In what does the requisite liberal democratic character consist? It consists in part in the willingness to be a good political loser. When a liberal democratic government is defeated in an election, it steps aside gracefully, if reluctantly, handing over the reins of power to its opponents and becoming the “loyal opposition.” This feature of liberal democracy may have become a banal commonplace to its citizens, but it is actually a startling departure from what might well be called “normal” political practice. For most of history—and still in parts of the world—those in power have refused to concede the legitimacy of their opponents and to accept the principle of regular alternation in office. So uncommon is the political good loser that, according to Madison, even “the most frivolous and fanciful distinctions have been sufficient to kindle [the] most violent conflicts.” Lowering the ends of politics – i.e., substituting Tocqueville’s “small party” politics for its “great party” alternative – is the necessary, but perhaps not sufficient, condition for lowering the temperature of politics.
Yet the temperature must be lowered. Somehow, the naturally violent inclinations of the political partisan – even the “small party” partisan – must be moderated by good sportsmanship. Having actually encouraged citizens to indulge their partisan inclinations, to form parties and engage in political battle, liberal democracy then requires them to do something difficult and uncommon: to accept defeat. To use a formulation by Ralph Lerner with which Berns agreed, liberal democracy depends on the willingness to concede that even on “difficult questions” people “may differ in opinion and yet be patriots” (1967, 137).
Where will this citizen character come from in a regime that eschews character formation as a central end or purpose? Berns, guided by Tocqueville, discussed many sources. Here I will focus on just one: The educative effect of political institutions. And in this respect, I’m particularly interested in the distinction Berns drew between representative government and government by judiciary. Which institutional policy prescription best fosters liberal democratic character?
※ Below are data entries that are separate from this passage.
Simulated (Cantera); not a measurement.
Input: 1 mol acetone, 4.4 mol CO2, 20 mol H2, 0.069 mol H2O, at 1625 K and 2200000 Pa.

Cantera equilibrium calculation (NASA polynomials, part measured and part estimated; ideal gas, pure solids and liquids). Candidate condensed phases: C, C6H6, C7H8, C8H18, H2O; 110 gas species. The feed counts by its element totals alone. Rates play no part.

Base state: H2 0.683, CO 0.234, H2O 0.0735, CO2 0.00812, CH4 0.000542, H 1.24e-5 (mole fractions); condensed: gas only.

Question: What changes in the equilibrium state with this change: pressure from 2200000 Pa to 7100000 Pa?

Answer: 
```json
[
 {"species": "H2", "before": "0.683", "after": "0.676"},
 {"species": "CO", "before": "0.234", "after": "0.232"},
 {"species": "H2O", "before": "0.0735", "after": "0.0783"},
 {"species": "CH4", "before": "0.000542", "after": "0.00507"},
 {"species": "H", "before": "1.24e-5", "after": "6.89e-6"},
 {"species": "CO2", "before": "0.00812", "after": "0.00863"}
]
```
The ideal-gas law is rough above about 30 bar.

The deliberative processes of representative government, writes my co-panelist Joseph Bessette, require participants to “be open to the facts, arguments, and proposals that come to their attention,” and to “share a general willingness to learn from their colleagues and others” (1994, 46). Indeed, representative processes arguably help to produce the very virtues they require. For Berns, the rules for constructing legislative majorities “encourage accommodation.” They do so by requiring “debate,”
which implies on the part of those participating in it a capacity and willingness to be persuaded, persuaded by another with an equal right to form the majority or to be part of it, with an equally legitimate interest, and, perhaps, with a superior argument. And it implies, and even encourages, the willingness to abide by the vote of the majority assembled (1987, 143).
Berns saw such moderating and accommodating influences as necessary to secure government by consent.
Later in the same book – Taking the Constitution Seriously (1987) – Berns restated the point:
Success in the legislature is measured by the extent to which one’s interest is accommodated in the law adopted by the majority, and to achieve that success it is necessary to display a willingness to be accommodating oneself (224).
Success in the modern courts, he immediately went on to say, is measured quite differently. It is
now measured by having one’s interest declared a right, and with the right comes the freedom to be immoderate… (224).
No longer content with the widely supported natural rights emphasized by the founding generation, modern courts declare new rights with no solid foundation and little agreement. “It is not possible to believe,” said Berns, “that we could have founded a government on the right to terminate a pregnancy” (1987, 226).
When new rights are “created in the teeth of profound opposition,” moreover, they tend to “divide the community into warring camps” (1987, 228). In short, while representative institutions foster the “willingness to be accommodating,” modern judicial edicts fuel Madison’s natural tendency toward “violent conflict.”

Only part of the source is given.